Professing Vows

Professing Vows

By | 2016-09-27T15:50:18+00:00 September 27, 2016|Discipleship, Liturgy, Virtue & Moral Life, Vocation|

I would wager that Chapter 7 in the Book of Numbers is not high on the prayerful reading list for those preparing for marriage or religious vows. This rather dry chapter describes the offerings of the leaders of the twelve tribes of Israel when Moses was anointing, consecrating, and dedicating the altar at Mount Sinai.

The one who presented his offering on the first day was Nahshon, son of Amminadab, of the tribe of Judah. His offering consisted of one silver plate weighing a hundred and thirty shekels and one silver basin weighing seventy shekels according to the sanctuary shekel, both filled with bran flour mixed with oil for a grain offering; one gold cup of ten shekels’ weight filled with incense; one bull from the herd, one ram, and one yearling lamb for a burnt offering; one goat for a purification offering; and two bulls, five rams, five he-goats, and five yearling lambs for a communion sacrifice. This was the offering of Nahshon, son of Amminadab. (Nm 7:12–17)
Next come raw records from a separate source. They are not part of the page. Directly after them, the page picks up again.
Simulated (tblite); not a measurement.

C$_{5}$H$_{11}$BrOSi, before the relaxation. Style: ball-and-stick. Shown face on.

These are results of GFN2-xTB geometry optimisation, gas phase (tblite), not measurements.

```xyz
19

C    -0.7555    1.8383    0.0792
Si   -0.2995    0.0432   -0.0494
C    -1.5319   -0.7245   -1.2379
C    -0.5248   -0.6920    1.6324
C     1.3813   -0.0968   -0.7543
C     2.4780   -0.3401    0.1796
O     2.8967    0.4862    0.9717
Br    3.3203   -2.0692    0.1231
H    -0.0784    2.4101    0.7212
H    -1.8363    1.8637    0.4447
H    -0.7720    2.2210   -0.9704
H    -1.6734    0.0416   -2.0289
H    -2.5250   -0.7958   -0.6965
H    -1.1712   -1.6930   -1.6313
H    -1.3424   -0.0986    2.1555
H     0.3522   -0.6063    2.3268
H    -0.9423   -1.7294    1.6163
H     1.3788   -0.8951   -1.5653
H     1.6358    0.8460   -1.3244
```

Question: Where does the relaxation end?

Each day, the leader of a different tribe presents this same offering. The identical listing of offerings is spelled out in full twelve times and then concludes with a summary list that tabulates the items given on those twelve days. It is precisely this repetition of the entire offering presented individually by each tribe that highlights three important aspects of marriage and religious vows.

First, in both religious and marriage vows, we speak the entire formula of the vows individually. This is different from almost every other profession in the Church. At baptism, at our renewal of our baptismal promises at Easter, and at confirmation, we respond to the questions of faith with the simple affirmation “I do.” Likewise, during the ordination rite, candidates respond to the questioning by the bishop with “I do.” When we pray the Creed at Mass, we profess our faith by means of a complete formula, but this profession is recited communally, which differs from marriage and religious vows.

Second, in professing our vows, we speak them openly in front of the community in a public act, just as the offering of each of the leaders of the twelve tribes was done publicly and recorded. The act of speaking the vows is an important part of marriage or religious profession, just as speaking one’s sins to a priest is an essential aspect of confession. But making a vow is not merely the recitation of a series of words. Words originate inside of us, in our minds, but they require air and bodily motor skills to be spoken: speaking a vow is thus the work of a whole person, mind and body, offering himself or herself to God and, in the case of marriage, to one’s spouse.

Third, it does not matter whether one is the first, the fifth, or the twelfth person to profess vows. Profession by its very nature has to be made by an individual person, and each profession has the same value. Furthermore, our vows are not an isolated act but one that impacts all our actions. Just as daily sacrifices, regular offerings, and sin offerings were required under the Old Covenant, so too our every thought, word, and deed throughout our lives should bring us closer to God and (if married) to our spouses. By including a detailed description of individual offerings, the Book of Numbers reminds us to frequently return and meditate on our own vows. Some religious renew their profession to God each morning, just as some married couples renew their wedding vows each night before going to bed.

The offerings recounted in Numbers 7 can make for a very repetitive and even boring text, tempting us to skim the verses or even just skip to chapter 8. In doing so, we would miss the conclusion of the offerings where Moses enters the meeting tent “to speak with the LORD.” The voice of the Lord speaks to us as we offer something much greater than a silver plate, a silver basin, a golden dish, bulls, rams, goats, oxen, incense, flour, and oil. In our vows, we offer our whole selves.

Image: Lawrence Lew, O.P., Marriage of the Virgin to St Joseph (used with permission).

About this Brother:

Br. Nicholas Schneider, O.P.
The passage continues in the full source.